Kirlin did not report his compliance with eligibility requirements prior to placing his ads in the telephone directory.
C. DR 2-105(A)(2) prohibits listing more than three areas of practice, and the respondent is charged with violating this rule as well.
II. The Respondent's Arguments.
The respondent does not claim that he has complied with the advertising rules at issue; he attacks the constitutionality of the rules themselves. The respondent contends that DR 2-101 and DR 2-105 are invalid on their face and as applied to him because they impermissibly restrict his communications with prospective clients in violation of the First and Fourteenth Amendments to the United States Constitution and article I, section 7 of the Iowa Constitution. He also challenges DR 2-101 on the ground that, as applied, it constitutes a taking of his property without just compensation in violation of the Fifth and Fourteenth Amendments to the United States Constitution and article I, section 18 of the Iowa Constitution.
Our review in disciplinary cases is de novo. Ct. R. 118.10, .11. We give respectful consideration to the findings of the commission but are not bound by them. Iowa Sup. Ct. Bd. of Prof'l Ethics & Conduct v. Postma, 555 N.W.2d 680, 681 (Iowa 1996).
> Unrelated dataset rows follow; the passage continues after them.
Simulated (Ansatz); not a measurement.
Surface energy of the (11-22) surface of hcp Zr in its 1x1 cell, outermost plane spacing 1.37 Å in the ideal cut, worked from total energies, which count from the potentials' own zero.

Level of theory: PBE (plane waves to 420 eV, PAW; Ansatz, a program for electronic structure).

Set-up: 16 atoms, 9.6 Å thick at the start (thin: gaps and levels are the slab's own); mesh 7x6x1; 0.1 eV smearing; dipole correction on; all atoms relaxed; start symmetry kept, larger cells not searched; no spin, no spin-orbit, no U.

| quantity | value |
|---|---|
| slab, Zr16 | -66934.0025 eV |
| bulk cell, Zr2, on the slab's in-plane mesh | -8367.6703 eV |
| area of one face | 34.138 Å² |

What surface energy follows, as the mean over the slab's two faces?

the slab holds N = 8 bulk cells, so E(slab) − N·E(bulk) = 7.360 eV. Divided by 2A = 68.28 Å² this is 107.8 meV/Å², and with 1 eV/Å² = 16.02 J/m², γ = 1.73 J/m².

A. DR 2-105(A)(4). We held in Wherry that DR 2-105(A)(4) satisfies the test for constitutionality in Central Hudson Gas & Electric Corp. v. Public Service Commission, 447 U.S. 557, 100 S.Ct. 2343, 65 L.Ed.2d 341 (1980) (and thus the test later adopted for attorney advertising in Florida Bar ). Wherry, 569 N.W.2d at 825. We therefore summarily reject Kirlin's similar challenge to that rule here. Our state constitutional provisions regarding freedom of speech have generally been held to be coextensive with the federal constitution, and Kirlin's argument based on the Iowa Constitution must therefore fail as well. See State v. Lacey, 465 N.W.2d 537, 539-40 (Iowa 1991) (state and federal claims regarding freedom of speech treated simultaneously); Des Moines Register & Tribune Co. v. Osmundson, 248 N.W.2d 493, 498 (Iowa 1976) (same).
B. DR 2-101(C). In 1994 this court amended DR 2-101(C) to require that advertising containing references to memberships in professional organizations include the “notice to the public” quoted above. Kirlin's advertisements in the 1994-95 and 1995-96 telephone directories did not comply.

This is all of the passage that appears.